Fixing the Piping/Chaining Issue

Well, I think the main advantage of using a unicode binary operator (or maybe hijacking ' in a package) over PR #24990 is that it can be implemented right now without changing the parser. But aside from that, it does basically the same thing as PR #24990 except with an additional noisy character. In order to get a □ >† 5 syntax to work I think we would need a parser change. But if we’re going to do a parser change, then we might as well just do PR #24990. :slight_smile:

To clarify, the c() / ' implementation above only captures exactly one function call. Unfortunately, I don’t think it helps with things like _.x > 2.

2 Likes

Yeah, I think the ultimate objective should be to find settle on a syntax which can be a proper part of the language, so that the effort to build out the other things that would depend on it can be justified.

Fun sidenote though, for the adjoint-hijacking script, you can use : instead of . There’s hardly an instance that you would care to send : as an argument to a function anyway.

1 Like

This proposal is interesting so I implemented it in a JuliaSyntax draft PR. You can play with it in a live Julia session/REPL as described here:

I also implemented a (extremely hacky) version of underscore lowering to go along with that PR for comparison.

I admit I’m slightly exhausted by the underscores/piping syntax discussion at this point and I (ahem) have not yet read this whole thread :slight_smile: Though I’ve read enough to see several ideas reinvented here which have also been discussed in the past! For example, the adjoint trick has been done before IIRC.

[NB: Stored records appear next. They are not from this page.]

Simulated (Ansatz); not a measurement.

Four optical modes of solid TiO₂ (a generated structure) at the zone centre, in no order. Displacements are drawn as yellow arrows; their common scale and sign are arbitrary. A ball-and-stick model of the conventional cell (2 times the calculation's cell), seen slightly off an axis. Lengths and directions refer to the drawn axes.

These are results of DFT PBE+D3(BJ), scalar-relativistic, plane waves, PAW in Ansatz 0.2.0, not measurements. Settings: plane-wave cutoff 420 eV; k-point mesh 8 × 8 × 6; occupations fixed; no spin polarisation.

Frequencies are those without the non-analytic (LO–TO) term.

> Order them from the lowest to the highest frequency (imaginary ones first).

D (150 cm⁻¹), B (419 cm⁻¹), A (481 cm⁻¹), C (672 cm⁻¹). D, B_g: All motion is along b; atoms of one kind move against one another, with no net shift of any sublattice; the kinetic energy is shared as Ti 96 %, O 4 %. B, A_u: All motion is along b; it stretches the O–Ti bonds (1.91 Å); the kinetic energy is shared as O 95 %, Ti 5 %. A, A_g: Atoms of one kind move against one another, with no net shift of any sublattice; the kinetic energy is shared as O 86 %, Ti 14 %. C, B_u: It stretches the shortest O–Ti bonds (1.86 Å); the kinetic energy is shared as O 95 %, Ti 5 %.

I can see that the original proposal in this thread has been somewhat-abandoned. But as a demo of how the infrastructure in JuliaSyntax.jl might help with this kind of design discussion I think the PR might be somewhat interesting.

16 Likes

I admit I haven’t read this thread fully, only skimmed it, but didn’t see actual examples implemented with the proposed syntax vs with already existing general solutions in packages. For ease of comparison, this would be great.

Personally, I now use (my) DataPipes.jl for piping. Below is an example of tabular data processing with it, showcasing main features — looks quite convenient and reads intuitive to me. Anything that can be improved further with new syntax?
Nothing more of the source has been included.